In the same month, the Gujarat government launched an ‘eNagar’ project that included creating eight Wi-Fi zones in Ahmedabad, and the Karnataka government announced wireless internet connectivity in five hotspots in Mangalore. The New Delhi municipal council joined in last month, announcing Wi-Fi services in Khan Market, Connaught Place and Karol Bagh that will be free for the first 15 minutes of use.
In Mumbai, with Assembly polls in October, it is becoming a political issue. On Sunday, the Maharashtra Navnirman Sena launched two one-kilometre free Wi-Fi zones in the suburb of Vile Parle, in a clear attempt to outwit the Shiv Sena, its rival party in the state.

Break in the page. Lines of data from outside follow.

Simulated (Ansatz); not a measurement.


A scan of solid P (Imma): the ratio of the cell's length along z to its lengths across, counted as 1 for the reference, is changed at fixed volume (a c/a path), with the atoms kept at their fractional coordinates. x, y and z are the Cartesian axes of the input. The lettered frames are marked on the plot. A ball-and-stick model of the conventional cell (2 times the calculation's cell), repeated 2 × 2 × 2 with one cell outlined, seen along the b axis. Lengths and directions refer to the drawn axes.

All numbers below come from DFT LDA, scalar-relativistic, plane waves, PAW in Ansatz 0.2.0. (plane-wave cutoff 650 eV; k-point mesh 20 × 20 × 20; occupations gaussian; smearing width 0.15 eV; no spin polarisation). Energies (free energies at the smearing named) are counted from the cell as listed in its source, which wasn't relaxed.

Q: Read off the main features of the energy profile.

The Shiv Sena, under Uddhav Thackeray, listed free Wi-Fi for Mumbai in its 2012 manifesto for the city’s civic election, but has still not been able to get clearances from the municipal corporation to begin the service in the Shivaji Park area.
The MNS, headed by Raj Thackeray, has now stolen the Sena’s thunder by being the first political party to provide free Wi-Fi on public roads in Mumbai, even though the party is not in power either at the state or city level. The MNS has tied up with Orbit, a local cable operator, to provide the service, and is banking on advertisements to support the project financially.
“Free Wi-Fi is available in so many hotels, malls and restaurants today, and we wanted to do something for the city’s youth,” said Abhishek Sapre, an MNS party worker who led the public Wi-Fi project. “Today’s luxury is tomorrow’s necessity, and free internet is something that people expect from leaders these days.”
For the MNS – as well as the other political parties in power that have jumped on the Wi-Fi bandwagon – free internet has become an attractive new sop with which to lure urban voters. With the new BJP government at the Centre, the idea of a ‘smart city’ that is digitally networked is gaining more popularity.
But should governments be treating internet access as a necessary service that they must provide for free alongside other infrastructure? In a country that lags behind in providing basic sanitation, electricity and education, how high up should internet connectivity be on the official priority list?
Most media experts believe there are social benefits to internet access that make it important for governments to provide it to the masses.
“It is well documented that access to the internet can lead to the development of an entrepreneurial spirit among people, who are then able to generate avenues of self-employment,” said Pankaj Joshi, executive director of the Urban Development Research Institute, a non-profit think tank based in Mumbai.
For the past year, the Institute has been working on a ‘digital inclusion project’, an advocacy initiative to push for internet access to be made a part of Mumbai’s development plans.
“Having internet access opens up a whole range of new opportunities for people to participate in the social, economic and political life of the country, and thus to improve their own lives,” said Anja Kovacs, project director at the Delhi-based Internet Democracy Project, a research and advocacy initiative, in an email interview. Because internet access can be expensive, by offering free services, the government can create a level playing field, says Kovacs.
The Bihar government’s department of information and technology, which launched the Patna Wi-Fi zone, claims that the service is meant to improve access to knowledge for the youth.
“The zone we selected includes a lot of colleges and coaching centres, so that students can use it to access study material,” said Raj Ranjan, a government official in charge of the project. People are using it to access forms online, he said.
While the Patna Wi-Fi zone has been functional for four months, the Delhi service is yet to actively launch. Services in Bangalore and Ahmedabad have also begun, but the latter is still in the pilot stage.
“Political parties may want to score brownie points over each other through free internet services, but if they are becoming more citizen-centric through such initiatives, it is a welcome move,” said Nilotpal Chakravarti, associate vice president of the Internet and Mobile Association of India.
The only glitch, in a country like India, is the fact that very few people have access to devices like smart phones, tablets or laptops, even if they may be getting cheaper. “If the government really wants to provide equal opportunities for all, it should also establish public internet access points where the public can gain access through personal computers or laptops and get online for free,” said Kovacs.